Edge Results Shown First

When you look at the leaderboard, callers are ranked in a specific order: callers with a statistically-supported edge (95% CI entirely above the 50% coin-flip) appear first. Then callers whose results are negative (95% CI entirely below 50%). Then callers with insufficient data or no significant edge.

This isn't bias — it's the honest way to surface signal. If a caller has only 15 calls with a 73% win rate, they'll be ranked below a caller with 200 calls and a 55% win rate, because the first caller's sample is too small to trust.

Why this matters: A small sample that looks amazing is often just noise. By ranking edge results first, we surface the callers with enough data to say something meaningful — not the ones who happened to get lucky on their first 10 calls.

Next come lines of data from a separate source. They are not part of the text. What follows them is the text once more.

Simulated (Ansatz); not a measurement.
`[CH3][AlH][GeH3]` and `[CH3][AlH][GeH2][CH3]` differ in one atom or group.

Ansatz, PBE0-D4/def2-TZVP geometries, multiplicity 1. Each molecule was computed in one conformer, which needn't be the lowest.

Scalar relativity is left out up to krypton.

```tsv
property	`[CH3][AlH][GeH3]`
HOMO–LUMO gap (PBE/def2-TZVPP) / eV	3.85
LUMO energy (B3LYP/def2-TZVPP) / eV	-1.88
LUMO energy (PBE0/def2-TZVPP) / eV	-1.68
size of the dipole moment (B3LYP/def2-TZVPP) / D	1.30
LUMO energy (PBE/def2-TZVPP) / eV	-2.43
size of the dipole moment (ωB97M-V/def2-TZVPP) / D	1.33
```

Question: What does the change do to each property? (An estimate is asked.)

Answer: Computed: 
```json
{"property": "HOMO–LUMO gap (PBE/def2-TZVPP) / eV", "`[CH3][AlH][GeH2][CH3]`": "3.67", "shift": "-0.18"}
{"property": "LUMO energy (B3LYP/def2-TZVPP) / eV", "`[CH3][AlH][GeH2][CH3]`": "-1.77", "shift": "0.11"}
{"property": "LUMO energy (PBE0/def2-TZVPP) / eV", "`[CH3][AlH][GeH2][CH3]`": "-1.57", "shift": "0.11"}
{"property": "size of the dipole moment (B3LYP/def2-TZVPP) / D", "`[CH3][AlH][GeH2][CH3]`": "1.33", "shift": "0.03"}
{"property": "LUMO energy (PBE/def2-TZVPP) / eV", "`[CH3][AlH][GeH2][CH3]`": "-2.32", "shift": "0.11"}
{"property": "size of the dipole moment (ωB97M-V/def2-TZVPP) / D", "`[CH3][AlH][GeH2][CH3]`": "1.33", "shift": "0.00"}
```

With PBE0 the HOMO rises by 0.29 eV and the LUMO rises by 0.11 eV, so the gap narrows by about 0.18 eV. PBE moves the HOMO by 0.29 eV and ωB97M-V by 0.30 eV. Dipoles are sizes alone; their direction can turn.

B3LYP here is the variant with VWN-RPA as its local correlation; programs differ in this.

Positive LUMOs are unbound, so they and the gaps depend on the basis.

(1) Significance Flag Explanation

Every horizon gets one of four flags. These aren't opinions — they're computed from the statistics:

Flag Meaning What It Looks Like
edge The caller's hit rate is statistically above 50% — the lower bound of the 95% CI is above 50%. This means we can say with 95% confidence that the caller is better than a coin flip. CI: [58.2%, 74.1%] → lower bound 58.2% > 50%
negative The caller's hit rate is statistically below 50% — the upper bound of the 95% CI is below 50%. This caller is worse than random at this horizon. CI: [31.3%, 46.8%] → upper bound 46.8% < 50%
not significant The 95% CI overlaps 50%. The caller's results could be from random chance — we can't rule out a coin flip. CI: [42.5%, 61.2%] → 50% is inside the range
insufficient sample Fewer than 20 calls at this horizon. No statistical test is reliable with such a small sample. We simply refuse to call it anything. n = 12 → below minimum gate of 20
Key rule: A caller with 4/5 correct calls (80%) shows "insufficient sample," not "edge." The minimum sample of 20 is a hard gate — no exceptions. Even 19/19 (100%) would be flagged insufficient because nineteen calls aren't enough to trust the statistics.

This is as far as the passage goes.